Ukrainian authorities denied reports of having made any arrests in connection to the toppling of a statue of Vladimir Lenin in Kiev during mass anti-Russia protests on Sunday.
A deputy of the opposition party Udar, Valery Karpuntsov, said Monday police had arrested several protesters for trying to pilfer parts of a toppled statue of Lenin to take away as a souvenir. The lawmaker also said several bystanders had been arrested for having made derogatory comments about Lenin and Stalin.
Karpuntsov said none of the arrests concerned anyone directly involved in the monument's toppling but he did not specify the identities of the vandals, whose faces were hidden by masks as they brought down the monument of the former Soviet leader on Bessarabskaya Ulitsa, RBC reported.
Sunday's protesters lit flares, hurled smoke grenades and covered the monument's pedestal with the national flag of Ukraine and a red-and-black nationalist banner, RIA Novosti reported.

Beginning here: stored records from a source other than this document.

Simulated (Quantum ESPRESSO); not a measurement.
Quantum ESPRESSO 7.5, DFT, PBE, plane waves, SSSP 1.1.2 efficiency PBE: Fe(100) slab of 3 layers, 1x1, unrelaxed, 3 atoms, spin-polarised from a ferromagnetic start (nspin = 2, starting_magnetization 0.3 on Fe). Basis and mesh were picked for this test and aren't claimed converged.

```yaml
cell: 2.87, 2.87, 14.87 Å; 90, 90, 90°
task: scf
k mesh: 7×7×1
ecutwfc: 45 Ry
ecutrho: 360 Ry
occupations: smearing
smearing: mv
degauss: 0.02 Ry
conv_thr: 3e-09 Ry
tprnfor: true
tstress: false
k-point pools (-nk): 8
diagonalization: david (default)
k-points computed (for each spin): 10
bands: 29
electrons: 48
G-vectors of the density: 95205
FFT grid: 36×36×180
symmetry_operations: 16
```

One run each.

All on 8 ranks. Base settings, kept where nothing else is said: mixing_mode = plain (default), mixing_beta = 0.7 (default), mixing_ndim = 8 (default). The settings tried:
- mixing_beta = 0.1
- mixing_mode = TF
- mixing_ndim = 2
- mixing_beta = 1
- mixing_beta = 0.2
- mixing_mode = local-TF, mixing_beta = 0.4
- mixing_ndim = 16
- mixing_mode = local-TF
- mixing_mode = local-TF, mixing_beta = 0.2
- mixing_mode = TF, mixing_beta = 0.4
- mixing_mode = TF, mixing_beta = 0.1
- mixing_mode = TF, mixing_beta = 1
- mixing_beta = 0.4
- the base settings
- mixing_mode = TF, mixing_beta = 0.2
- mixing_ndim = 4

Authorities have opened a criminal investigation into the demolition of the monument, which was erected in 1946 to honor the former Soviet leader and is one of many statues of Lenin overlooking squares across the former Soviet Union.
The incident followed days of unrest in Kiev that saw hundreds of thousands of Ukrainians take to the streets urging the country's president to sack his government and re-establish ties with the European Union.